Maptimization Details

From IS415-Geospatial Analytics for Business Intelligence
Jump to navigation Jump to search

HOME

PROPOSAL

DETAILS

POSTER

APPLICATION

RESEARCH PAPER


Jury


Motivation and Problem Discovery

Motivation

With families in Singapore moving towards modern times where both parents or couple work full-time, domestic household chores are performed much less due to time-constraints. Jelivery Service(JS) Pte Ltd aims to alleviate this issue by providing convenient laundry washing services.

Problem

Currently, Jelivery Services operations function on delivering laundry to each customer's doorsteps regardless of distribution demand nor distance. This creates an issue where deliveries are sometimes time-inefficient and very fuel-consuming for its employees. This results a high operational cost on the company's expenses, making their profit margin very thin.

Proposed Solution

Our group, Maptimization, aims to optimize Jelivery Service's business process by streamlining it via the creation of single-best-point(s) for laundry collections/returns based on the layout of the area and zone. This would increase efficiency and ultimately improve customer satisfaction by providing the best convenience to them possible. Through the use of K-means clustering and sufficient data points, we would be able to create an optimization model.

Solution and Implementation

Approaches

Elbow method

Kmean clustering is to define clusters such that the total intra-cluster variation [or total within-cluster sum of square (WSS)] is minimized. The total WSS measures the compactness of the clustering and we want it to be as small as possible. The Elbow method looks at the total WSS as a function of the number of clusters: One should choose a number of clusters so that adding another cluster doesn’t improve much better the total WSS.

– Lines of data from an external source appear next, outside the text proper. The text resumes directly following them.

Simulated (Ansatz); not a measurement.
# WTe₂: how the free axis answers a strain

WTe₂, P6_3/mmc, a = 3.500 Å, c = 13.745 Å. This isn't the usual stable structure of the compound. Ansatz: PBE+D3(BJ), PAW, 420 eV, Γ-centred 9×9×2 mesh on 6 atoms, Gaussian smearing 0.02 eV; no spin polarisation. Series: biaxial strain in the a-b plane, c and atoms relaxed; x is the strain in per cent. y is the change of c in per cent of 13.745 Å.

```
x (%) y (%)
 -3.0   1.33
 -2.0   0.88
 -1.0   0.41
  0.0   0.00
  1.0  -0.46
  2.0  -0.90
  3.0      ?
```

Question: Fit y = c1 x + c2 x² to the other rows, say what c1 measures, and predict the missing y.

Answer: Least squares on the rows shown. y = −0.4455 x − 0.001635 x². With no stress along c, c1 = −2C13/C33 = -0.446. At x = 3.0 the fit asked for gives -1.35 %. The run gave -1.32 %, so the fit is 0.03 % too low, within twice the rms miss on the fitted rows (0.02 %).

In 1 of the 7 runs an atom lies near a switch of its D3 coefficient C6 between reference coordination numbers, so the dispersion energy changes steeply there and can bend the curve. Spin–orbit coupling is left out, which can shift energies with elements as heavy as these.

The optimal number of cluster take on the following steps: 1. Compute clustering algorithm (e.g., k-means clustering) for different values of k. For instance, by varying k from 1 to 10 clusters. 2. For each k, calculate the total within-cluster sum of square (wss). 3. Plot the curve of wss according to the number of clusters k. 4. The location of a bend (knee) in the plot is generally considered as an indicator of the appropriate number of clusters.

Elbowmethod.jpg

From the above result, we observe that the decrease in marginal different start to occur around k=5, which recommend the optimal number of k cluster to be 5.

Average silhouette method

Average silhouette method The average silhouette approach we’ll be described comprehensively in the chapter cluster validation statistics (Chapter @ref(cluster-validation-statistics)). Briefly, it measures the quality of a clustering. That is, it determines how well each object lies within its cluster. A high average silhouette width indicates a good clustering. Average silhouette method computes the average silhouette of observations for different values of k. The optimal number of clusters k is the one that maximize the average silhouette over a range of possible values for k (Kaufman and Rousseeuw 1990). The algorithm is similar to elbow method which take on the following steps: 1. Compute clustering algorithm (e.g., k-means clustering) for different values of k. For instance, by varying k from 1 to 10 clusters. 2. For each k, calculate the average silhouette of observations (avg.sil). 3. Plot the curve of avg.sil according to the number of clusters k. 4. The location of the maximum is considered as the appropriate number of clusters.

Averagesilmethod.jpg

From the above result, we observe that the decrease in marginal different start to occur around k=5, which then recommends the optimal number of k cluster to be 5 to the user.

Gap statistic method

The gap statistic has been published by R. Tibshirani, G. Walther, and T. Hastie (Standford University, 2001). The approach can be applied to any clustering method. The gap statistic compares the total within intra-cluster variation for different values of k with their expected values under null reference distribution of the data. The estimate of the optimal clusters will be value that maximize the gap statistic (i.e, that yields the largest gap statistic). This means that the clustering structure is far away from the random uniform distribution of points. The algorithm works as follow:

Gapstaticmethod.jpg

The above result shows that the optimal number of k is 5.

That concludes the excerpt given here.